Let’s consider coffee. How much does the coffee in one cup cost as a commodity? Apparently it’s about 3p, traded on the stock exchange. At the point of sale, the lowest we are all used to paying is about 99p at the local Macdonalds.  We can go up market a tad and stop in at our local Costa, Nero or Starbucks and they heft the price to between £1.50 and £2.40 depending. Next we could go to a slightly more sophisticated experience and order a coffee after dinner at a Michelin star establishment which may knock us back £6 -7. Apparently having coffee in Monte Carlo is a bit more pricey and then in St Mark’s Square Venice, it gets to about 14 euro. This is the same coffee that costs about 3p on the stock exchange floor. So what are we paying for? I’ll leave that to you, but I imagine, it is the quality of the experience that we are paying for, and how being able to enjoy that quality experience makes us feel in some way that we have succeeded, that we are somehow better than when we started out.

And now the point of this. What about the coffee grower? How much does he get for the gruelling work he does to get that coffee to us, for us to have that experience? And would we be prepared to pay more so that he gets adequately compensated for his work? Would we be prepared to pay the grower for his essential role in our experience? I say, yes.
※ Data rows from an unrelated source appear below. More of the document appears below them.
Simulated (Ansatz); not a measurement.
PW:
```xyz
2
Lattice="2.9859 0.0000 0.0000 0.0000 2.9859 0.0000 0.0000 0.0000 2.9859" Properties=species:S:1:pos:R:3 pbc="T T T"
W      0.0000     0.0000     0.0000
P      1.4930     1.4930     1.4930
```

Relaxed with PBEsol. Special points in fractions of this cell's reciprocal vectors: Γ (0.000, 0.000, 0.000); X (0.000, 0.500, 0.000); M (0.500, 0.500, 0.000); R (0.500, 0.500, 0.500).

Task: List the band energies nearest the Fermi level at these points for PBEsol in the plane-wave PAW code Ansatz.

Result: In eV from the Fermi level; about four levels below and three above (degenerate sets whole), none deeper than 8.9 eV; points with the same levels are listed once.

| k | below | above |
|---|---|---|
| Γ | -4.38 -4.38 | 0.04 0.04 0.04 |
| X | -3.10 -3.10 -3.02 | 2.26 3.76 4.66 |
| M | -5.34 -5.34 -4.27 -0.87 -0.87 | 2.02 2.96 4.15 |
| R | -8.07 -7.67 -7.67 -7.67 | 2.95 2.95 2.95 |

And what of EFL teaching? Yes, there are those organisations that tender for 4,000 hours of lessons and sell to the lowest bidder, but that isn’t what we are talking about here. Let those who want to drink Macdonalds coffee be happy with their choice. We are looking at those students who want to change their lives, who want to benefit, qualitatively, from learning  English, those students who want to progress in their careers through the learning of English.  If we deliver that kind of quality, the kind of teaching that makes our clients feel better about themselves, which allows them to see themselves as having succeeded, would they not be prepared to make sure the person who partially engineered that experience be fairly compensated? I moot, yes. 

Who then is stopping us from benefitting from Fair Trade teaching? Who is standing in the way of ethical pay scales? Who is responsible for us not earning what we are worth? Is it us – the teachers – for undervaluing ourselves and our skills? Or is it market forces? I don’t believe it is market forces. If a trainer, teaching telephone skills is paid double what an English teacher is paid to teach the same skills IN ANOTHER LANGUAGE (so arguably teaching TWO skills), it cannot be market forces that are keeping EFL teachers in penury. If language schools are charging students anything from £40 – £90 for a one-to-one lesson, it is clear that students are prepared to pay for a quality learning experience. But if the teacher, who takes the responsibility for delivering that quality experience, who has trained and prepared and sweated to ensure that the client leaves having had an experience that leaves them feeling better than when they arrived,  is getting – at best – £15 of those pounds, where is the rest going?

And where should it be going? And why isn’t it?


4 responses »

  1. Indeed! These days I am pretty well-paid for what I do, for as long as the department has work for me, but in my first job on returning to the UK in 2006 I was working for ten pounds an hour net, and teaching 30 hours a week to make it livable. (Colchester English Study Centre – just in case anyone’s thinking of going there.) I have 30 years experience, CTEFLA, Dip TEFLA and am approved as a DELTA trainer by Cambridge ESOL. I don’t know of any other profession where experience and qualification count for so little.

    • I think it is appalling – I was a little taken aback when flushed with pride and clutching my DELTA, having done it along with running a department, preparing for a BC inspection, gearing up for a summer school and teaching, I wasn’t given even a teensy raise. Not being a bear of great courage, I carefully put my hard-won certificate away and dogged on with the job in hand. So maybe it IS out fault for not being more demanding and insisting on a decent salary. But at the end of the day, if I had left in a huff, I can’t think of anywhere that would have said, “Yes, do please join our happy throng and we’ll pay you what you’re worth.”